Power companies, regulators to demand penalty from CIL for supplying poor-quality coal; watchdog asks coal major to reply to monopoly charges in four weeks.
NEW DELHI/KOLKATA: Shipping rocky coal full of stones and boulders to power stations will be thing of the past as the Competition Commission of India's (CCI) director general has reported that Coal India abuses its monopoly to arm-twist customers. Meanwhile, state utilities and regulators have decided to penalise the state firm for selling poor-quality fuel.
In a rare case of a giant state monopoly facing the heat for bullying buyers, the competition watchdog has given Coal India four weeks to respond to the charges after the body's director-general concluded that CIL has violated provisions of Competition Act by acting in an unfair and discriminatory manner.
This follows an investigation triggered by aggrieved customers in the power sector. The investigation was launched after the Maharashtra State Power Generation Company (Mahagenco) followed by the Gujarat State Electricity Corporation (GSEC) alleged that Coal India and its subsidiary were abusing their monopolistic might to impose unfair terms on buyers.
New Delhi-based legal firm Praxis Counsel, representing Mahagenco, stated that CIL supplied coal in an ad hoc manner, misrepresented the grade and quality of coal and insisted on one-sided supply pacts. The Gujarat utility said that even if it rejected poor quality coal, the state monopoly would regard it as a case of deemed delivery and declare that the customer was liable to pay.
"The case initiated by Mahagenco will benefit everybody in the power sector that is ailing today. For the first time, any government company has been held guilty of unfair practices," said Sanjay Sen, senior advocate for Praxis Partners. Poor quality coal has increased costs for power producers.
CCI investigation found that the terms and conditions of CIL's fuel supply agreement (FSA) have been drafted unilaterally and there is no consultation process with other parties at any stage. "The conduct of CIL in this regard has been found to be independent of the market forces and it has been able to affect the consumers and market in its favour," read the report by office of the director general, CCI.
Separately, in a meeting of utilities, power firms and Coal India, it was decided that the state firm will now have to pay a penal surcharge for buying electricity from power generators if it supplies inferior grade of coal mixed with stones.
The meeting was also attended by representatives of Central Electricity Authority (CEA) and Central Electricity Regulatory Commission (CERC) following which a committee was formed with representatives from all stakeholders. It was decided that CIL should adhere to the grade it promises from April 1, or else pay penalty on the power it buys from utilities and power companies.

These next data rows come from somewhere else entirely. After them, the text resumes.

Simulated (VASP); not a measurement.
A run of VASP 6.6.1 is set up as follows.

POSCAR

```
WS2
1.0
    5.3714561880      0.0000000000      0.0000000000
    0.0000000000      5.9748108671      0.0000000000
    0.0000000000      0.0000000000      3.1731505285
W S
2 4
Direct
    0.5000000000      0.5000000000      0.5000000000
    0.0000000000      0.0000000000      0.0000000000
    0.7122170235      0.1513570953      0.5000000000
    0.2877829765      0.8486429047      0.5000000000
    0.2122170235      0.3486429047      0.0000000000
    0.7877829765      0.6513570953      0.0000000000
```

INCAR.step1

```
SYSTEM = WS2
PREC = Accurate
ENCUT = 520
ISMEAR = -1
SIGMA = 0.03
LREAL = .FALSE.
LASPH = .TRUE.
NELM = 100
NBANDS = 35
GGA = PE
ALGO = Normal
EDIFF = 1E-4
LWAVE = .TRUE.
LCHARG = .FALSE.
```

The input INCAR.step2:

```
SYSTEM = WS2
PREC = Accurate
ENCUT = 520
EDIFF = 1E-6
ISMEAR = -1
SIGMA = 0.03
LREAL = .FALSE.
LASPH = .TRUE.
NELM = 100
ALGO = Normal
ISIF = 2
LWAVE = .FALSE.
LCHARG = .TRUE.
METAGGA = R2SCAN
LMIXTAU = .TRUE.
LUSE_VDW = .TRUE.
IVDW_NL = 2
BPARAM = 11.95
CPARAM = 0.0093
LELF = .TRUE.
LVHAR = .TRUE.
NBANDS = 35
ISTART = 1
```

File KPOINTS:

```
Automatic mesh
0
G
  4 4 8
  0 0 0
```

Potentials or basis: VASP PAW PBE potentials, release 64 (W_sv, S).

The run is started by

In case CIL continues to supply stones with coal beyond April 1, 2013, this committee will take up the issue with the regulators and impose upon the surcharge on CIL. "CERC and CEA have agreed to the concept of CIL paying a surcharge in case of grade slippage. If there is a slippage after April 1, the committee will appeal to the regulator for imposing the penalty on CIL. The exactly formula for imposing the penalty on power purchased is to be ascertained by the regulator once the committee approached the power regulator," a senior executive, present at the meeting told ET.